In a June 2009 report, I attempted to quantify the rise of American broadband. I found that by the end of 2008, U.S. consumers enjoyed 717 terabits per second of communications power, or bandwidth, equal to 2.4 megabits per second on a per capita basis. Today, bandwidth per capita approaches 3 megabits per second, an almost 23-fold increase since the dawn of deregulation in 2003.

This rise was possible because U.S. info-tech investment in 2008, to pick the most recent year, was $455 billion, or 22% of all America’s capital investment. Communications service providers alone invested some $65 billion. And this is real investment. As you can see in the graph below, there was another peak in 2000. But much of that era’s investment was due to (1) Y2K preparations; (2) the concentrated build-out of long-haul optical networks (too much capacity at the time, but useful over the, pun intended, “long haul”); and (3) wasteful duplication by communications service providers employing regulatory arbitrage strategies designed to exploit the very type of open access policies Benkler urges again. This new U.S. surge in info-tech investment looks to be far more sustainable, based on real businesses and sound incentives, not some centralized policy to pick “winners and losers.”

A number of other problems plague the Benkler report.

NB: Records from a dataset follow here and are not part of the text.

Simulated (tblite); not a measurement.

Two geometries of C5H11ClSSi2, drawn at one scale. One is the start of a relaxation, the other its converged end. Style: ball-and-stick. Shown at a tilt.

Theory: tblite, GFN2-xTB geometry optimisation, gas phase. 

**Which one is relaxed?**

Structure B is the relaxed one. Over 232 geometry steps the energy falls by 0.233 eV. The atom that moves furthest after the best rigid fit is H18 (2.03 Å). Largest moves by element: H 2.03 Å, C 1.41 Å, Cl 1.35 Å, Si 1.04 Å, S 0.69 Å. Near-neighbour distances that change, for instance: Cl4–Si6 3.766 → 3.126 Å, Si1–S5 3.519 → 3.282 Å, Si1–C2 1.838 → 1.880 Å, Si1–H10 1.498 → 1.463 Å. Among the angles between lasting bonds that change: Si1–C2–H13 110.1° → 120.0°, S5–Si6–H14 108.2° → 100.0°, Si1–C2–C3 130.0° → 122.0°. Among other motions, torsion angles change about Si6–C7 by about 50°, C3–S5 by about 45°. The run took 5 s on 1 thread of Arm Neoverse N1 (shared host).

As George Ou explains, the international data on broadband “speed” and prices are highly suspect. Benkler repeats findings from the oft cited OECD studies that show the U.S. is 15th in the world in broadband penetration. Benkler also supplements previous reports with apparently corroborating evidence of his own. But Scott Wallsten (now at the FCC) adjusted the OECD data to correct for household size and other factors and found the U.S. is actually more like 8th or 10th in broadband penetration. South Korea, the consensus global broadband leader, is just 6th in the broadband penetration metric. The U.S. and most other OECD nations, moreover, will reach broadband saturation in the next few years. Average download speeds in the U.S., Wallsten found, were in line with the mid-tier of OECD nations, behind Korea, Japan, Sweden, and the Netherlands. But Ou thinks there is yet more evidence to question the quality of the international data and thus the argument the U.S. is even this small distance behind.

US broadband providers deliver the closest actual throughput to what is being advertised, and it is well above 90% of the advertised rate.  When we consider the fact that advertised performance is often quoting raw signaling speeds (sync rate) which include a typical 10% protocol overhead and the measured speeds indicate payload throughput, US broadband providers are delivering almost exactly what they are advertising.  By comparison, consumers in Japan are the least satisfied with their broadband service despite the fact that they have the fastest broadband service.  This dissatisfaction is due to the fact that Japanese broadband customers get far less than what was advertised to them.  The Ofcom data is further backed up by Akamai data which provides the largest sample of real-world performance data in the world.  When real-world speeds are compared, the difference is nowhere near the difference in advertised speeds.

Cable broadband companies in Japan don’t really have more capacity than their counter parts in the United States yet they offer “160 Mbps” service.  While that sounds even more impressive than the Fiber to the Home (FTTH) offerings in Japan or the U.S., it’s important to understand that the total capacity of the network may only be 160 or 320 Mbps shared between an entire neighborhood with 150 subscribers.  Even if only 30 of those customers in a neighborhood takes up the 160 Mbps service, just 2 of those customers can hog up all the capacity on the network.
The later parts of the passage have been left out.